Data Retention & Privacy

How Hay automatically manages conversation data retention, anonymization, and GDPR compliance.

Overview #

Hay includes a built-in data retention system that automatically removes personal information from old conversations. This helps you comply with GDPR and other data protection regulations while preserving anonymized metadata for analytics.

Retention is opt-in — by default, conversations are kept indefinitely. Once you set a retention period, Hay handles cleanup automatically.

How It Works #

When a conversation passes the retention window, Hay anonymizes it rather than deleting it outright. This means:

Removed (personal data):

All messages in the conversation
Customer link (who the conversation was with)
Conversation title
Context and metadata
Linked document references
Associated vector embeddings

Preserved (for analytics):

Timestamps (created, closed, updated)
Conversation status and channel
Agent assignment
Organization ID

After anonymization, the conversation record remains with the title [Anonymized] and a deleted_at timestamp. This lets you keep aggregate metrics (resolution times, volume trends, channel distribution) without retaining any personal data.

Configuring Retention #

Go to Settings → Customer Privacy
Under Conversation Retention Period, choose a timeframe: 30, 60, 90 days, or indefinite
Save your changes

The retention period counts from when a conversation was closed. Only conversations with status closed or resolved are eligible for anonymization. Open or in-progress conversations are never touched.

Legal Hold #

Sometimes you need to preserve a specific conversation regardless of your retention policy — for example, during legal proceedings or an active dispute.

To place a conversation on legal hold:

Open the conversation
Use the legal hold toggle to enable it

Conversations on legal hold are exempt from automatic anonymization, even if they exceed the retention period. They remain fully intact until the hold is removed.

Cleanup Schedule #

The retention job runs automatically once per day (at 3:00 AM UTC). Each run:

Finds all organizations with a retention policy configured
Identifies closed/resolved conversations past the retention window
Skips conversations on legal hold
Deletes associated embeddings from the vector store
Deletes all messages
Anonymizes the conversation record
Writes an entry to the audit log

If an error occurs while processing one organization, the job continues with the remaining organizations.

Audit Trail #

Every retention cleanup is logged in the audit trail with:

Number of conversations anonymized
Number of messages deleted
Number of embeddings deleted
The retention period that was applied
The cutoff date used
The list of affected conversation IDs

You can review these logs to verify that retention is operating as expected.

FAQ #

What happens if I change the retention period?
The new period takes effect on the next daily run. Conversations that already exceed the new window will be anonymized.

Can I undo anonymization?
No. Anonymization permanently removes personal data. This is by design — GDPR requires that deleted data cannot be recovered.

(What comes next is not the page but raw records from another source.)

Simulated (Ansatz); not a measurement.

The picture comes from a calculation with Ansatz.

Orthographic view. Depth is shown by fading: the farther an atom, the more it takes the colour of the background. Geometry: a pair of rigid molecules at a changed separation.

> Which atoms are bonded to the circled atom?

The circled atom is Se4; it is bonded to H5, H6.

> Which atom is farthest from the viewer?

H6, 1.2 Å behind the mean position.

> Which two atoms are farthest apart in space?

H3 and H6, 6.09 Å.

Does retention affect analytics?
Aggregate analytics (conversation volume, resolution times, channel breakdown) are preserved. Per-conversation details and message content are not.

What about customer data exports?
Data exports (via Settings → Privacy) include all current data. If a conversation has already been anonymized, it will not appear in the export.

Are embeddings cleaned up too?
Yes. All vector embeddings linked to anonymized conversations are deleted, ensuring no semantic traces of the conversation remain in the vector store.